The Supreme Court has ended the rule of law
As you all know, earlier today the Supreme Court issued a brief ruling announcing that it would not hear the lawsuit filed by Texas against what appears to be massive election fraud.
If you're a Democrat, socialist, communist or liberal you're delighted. You tell yourself there could not possibly have been significant election fraud, but in any case you don't care if there was, because your party won. But for Americans who believe in the rule of law and the Constitution, you need to know what the court's ruling means.
First some needed background: as everyone knows, the Supreme Court is the highest court in the nation. Even though courts are not supposed to MAKE law, their decrees--rulings--have the force of law. If the court allows something, then whatever that is is treated AS IF it the law permits it.

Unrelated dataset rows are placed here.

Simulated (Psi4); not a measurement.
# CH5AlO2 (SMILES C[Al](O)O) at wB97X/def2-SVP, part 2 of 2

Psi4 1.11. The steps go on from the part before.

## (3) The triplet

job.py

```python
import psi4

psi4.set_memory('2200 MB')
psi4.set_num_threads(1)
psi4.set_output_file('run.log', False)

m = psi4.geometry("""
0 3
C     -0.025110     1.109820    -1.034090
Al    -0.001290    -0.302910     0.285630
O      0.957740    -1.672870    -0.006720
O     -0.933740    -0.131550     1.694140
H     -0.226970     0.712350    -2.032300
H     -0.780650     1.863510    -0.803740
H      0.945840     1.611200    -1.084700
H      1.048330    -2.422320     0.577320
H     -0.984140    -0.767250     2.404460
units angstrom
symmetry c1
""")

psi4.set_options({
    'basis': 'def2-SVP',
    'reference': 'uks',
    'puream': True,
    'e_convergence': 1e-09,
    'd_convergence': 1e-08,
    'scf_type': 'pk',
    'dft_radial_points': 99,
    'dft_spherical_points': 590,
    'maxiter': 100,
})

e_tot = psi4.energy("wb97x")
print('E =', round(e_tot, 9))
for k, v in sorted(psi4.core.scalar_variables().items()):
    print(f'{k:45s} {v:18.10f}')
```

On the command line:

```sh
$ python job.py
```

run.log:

And you need to know that if the Supreme Court refuses to "take" a case, refusal is interpreted as the Court saying that whatever was decided by a lower court in that case is the legally proper decision.
Second: While it's true that many lower courts have refused to hear various cases claiming election fraud, every one of those courts refused to hear those cases them without hearing open-court evidence supporting those claims.
That's worth repeating: EVERY court that has dismissed the election-fraud cases--including the U.S. Supreme Court--has done so without ever hearing the evidence. Moreover, no court order has ever declared there was no evidence, or too little evidence, or that it wasn't persuasive. Instead, every single case has been declined on procedural grounds.
Third: When one state sues another, the Constitution of the United States explicitly states that the Supreme Court has "original jurisdiction." That is, such cases go directly to the Supreme Court, instead of having to be filed in a lower court. Although the court has often tried to dodge that Constitutional order, whining that a given case (one it doesn't want to deal with) should be resolved by a lesser court, the Constitution is absolutely clear. (If you wanna look it up yourself, it's in Article III section 2.)
Fourth: in its VERY brief order refusing to take the case of massive election fraud, the court claimed that it was declining to hear Texas's lawsuit "for lack of standing under Article III of the Constitution."
"Standing" is a principle that says courts will
only hear a case if you've been damaged. For example, if your friend
was defrauded and you were to sue on your friend's behalf, courts
won't even let that go to trial because you aren't the injured party.
So with the Supreme Court refusing even to hear even one bit of evidence in the case, it means the court is implicitly claiming that citizens of states that voted for a candidate are NOT injured if election fraud in other states swings the election to the other candidate.
Let me repeat that: If the court refuses to hear the Texas case, they're claiming NO ONE in the entire country has the right to sue for massive election fraud.
Let that sink in for a minute.
Even if one party has video evidence of corrupt election workers repeatedly feeding the same stack of ballots into scanners, or refusing to match signatures on mail-in ballots, and has a thousand sworn affidavits from people in the room who watched it happen, the court says "No citizen of any other state was damaged, so we refuse to even hear the evidence."
What that means is that no future election fraud can ever be prosecuted, because today's ruling will be cited as precedent.
(Of course the court may well change its mind if Republicans ever steal an election.)
After the Democrat-ruled supreme court of Pennsylvania refused to hear lawsuits alleging election fraud in that state, no resident of that state could bring such a case, since the state's supreme court had closed that door. Courts in Michigan and Wisconsin have similarly refused to hear cases in those states. So Texas filed suit because it claimed vote fraud in the four defendant states deprived citizens of Texas of a fair election.
Unless you believe stealing an election doesn't harm the citizens of states won by Trump, it's hard to see how the U.S. Supreme Court could reasonably RULE that Texas lacked the legal standing to sue on behalf of its citizens.
If the court's utter horse-shit ruling--that no one in the country has the legal standing to sue for a stolen election--is allowed to stand (and what court can reversed it?), Democrats can steal elections in Dem-ruled states without fear of being prosecuted, since the courts in those states will refuse to hear any lawsuit, and the U.S. Supreme Court will claim no other state can sue the corrupt ones because of "lack of standing."
With its ruling today, the Supreme Court has ended the rule of law.